Almost everything about how we experience the internet has changed since it became a household staple decades ago. But as GIF-covered Geocities webpages have given way to streaming HD video, we've also been forced to upgrade the way we access the web as well. Now, with smartphones and tablets thrown into the mix, there are plenty of options for programs that allow you to peruse websites and search for information while keeping you safe from emerging threats. But just as new alternatives have become available, others have become less useful and put to rest. Now, a major tech company has announced it will soon shut down one iconic internet browser. Read on to see which popular surfing platform will be offline by tomorrow.
The internet browser market is a competitive space.
Considering how vital they are, many people don't give as much thought to which internet browser they use compared to the device they use to run it. In fact, it wasn't at all uncommon in the early days of the internet to simply settle for whichever program was preloaded. But as internet use has become more and more central to everyday life and the number of options has increased, many have become more proactive with their browser choice to ensure they get fast performance and reliable security.
But even with dozens of offerings, the browser world remains somewhat top-heavy. As of May 2022, the most popular browser worldwide was Google Chrome, with 64.95 percent of all users, according to Stat Counter. Apple's Safari browser was the second most widely used with 19.01 percent of users, before Microsoft Edge, Mozilla Firefox, and Samsung Internet all clock in at 3.99 percent, 3.26 percent, and 2.85 percent, respectively. And while many of these programs have managed to stay around for decades, one major player will soon be going offline.
One iconic browser will shut down tomorrow after nearly 27 years of service.

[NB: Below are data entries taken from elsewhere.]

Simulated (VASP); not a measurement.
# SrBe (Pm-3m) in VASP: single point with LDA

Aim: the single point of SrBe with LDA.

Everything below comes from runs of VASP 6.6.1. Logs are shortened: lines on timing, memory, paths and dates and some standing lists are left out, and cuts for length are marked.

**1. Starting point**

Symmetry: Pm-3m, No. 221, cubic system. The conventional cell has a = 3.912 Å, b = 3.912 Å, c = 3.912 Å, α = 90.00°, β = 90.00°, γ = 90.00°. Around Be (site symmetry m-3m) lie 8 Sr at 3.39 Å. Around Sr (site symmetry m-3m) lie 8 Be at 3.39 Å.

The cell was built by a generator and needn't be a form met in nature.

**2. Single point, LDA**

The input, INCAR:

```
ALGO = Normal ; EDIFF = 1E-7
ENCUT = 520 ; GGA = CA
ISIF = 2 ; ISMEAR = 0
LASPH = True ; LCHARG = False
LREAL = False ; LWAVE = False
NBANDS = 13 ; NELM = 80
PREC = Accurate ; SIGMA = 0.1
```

Microsoft has announced that its longstanding Internet Explorer browser will finally be completely phased out from support as of June 15. The browser has been in service for nearly 27 years since it first launched as an add-on with the release of Windows 95 in August 1995, ZDNet reports.
"We can't thank everyone enough for supporting Internet Explorer over the years. Many people and organizations around the world have depended on IE to support them as they've learned, grown, and conducted business online," Microsoft said in a statement outlining the changes.
The browser has been slowly rolled over into a newer product over the past few years.
A lot has changed since the pioneering browser first hit the web, which peaked with 95 percent of the market share in 2003, according to Mashable. And as stark competition arose offering faster navigation and better performance, the legacy browser was essentially left in the dust as its parent company shifted its focus onto a new, upgraded product.
"The future of Internet Explorer on Windows 10 lies in Microsoft Edge," Sean Lyndersay, Microsoft Edge program manager, said of the changes, per Mashable. "Not only is Microsoft Edge a quicker, more secure, and more contemporary browsing experience than Internet Explorer, but it also addresses a crucial concern: compatibility for older, legacy websites and applications."
However, the antiquated browser will still live on in one way. "Internet Explorer mode ('IE mode') is incorporated into Microsoft Edge, allowing you to view older Internet Explorer-based websites and applications directly from Microsoft Edge," Lyndersay explained.
The browser's shut down drew nostalgic and brutally honest reactions across social media.
While the browser's user base has dwindled for some time, news of the shutdown evoked nostalgic responses across social media—especially from millennials who used Internet Explorer in their earliest days online and grew up alongside it.
"I haven't used IE in decades, but it was the browser I had used for the majority [of] my childhood," one user wrote in a tweet. "Whether you loved or hated Internet Explorer, it'll be the end [of] an era."
Still, others had a more brutally honest take on the changes. "Internet Explorer to be finally shut down by Microsoft after 27 years. Thank you for helping us download other web browsers," one user tweeted.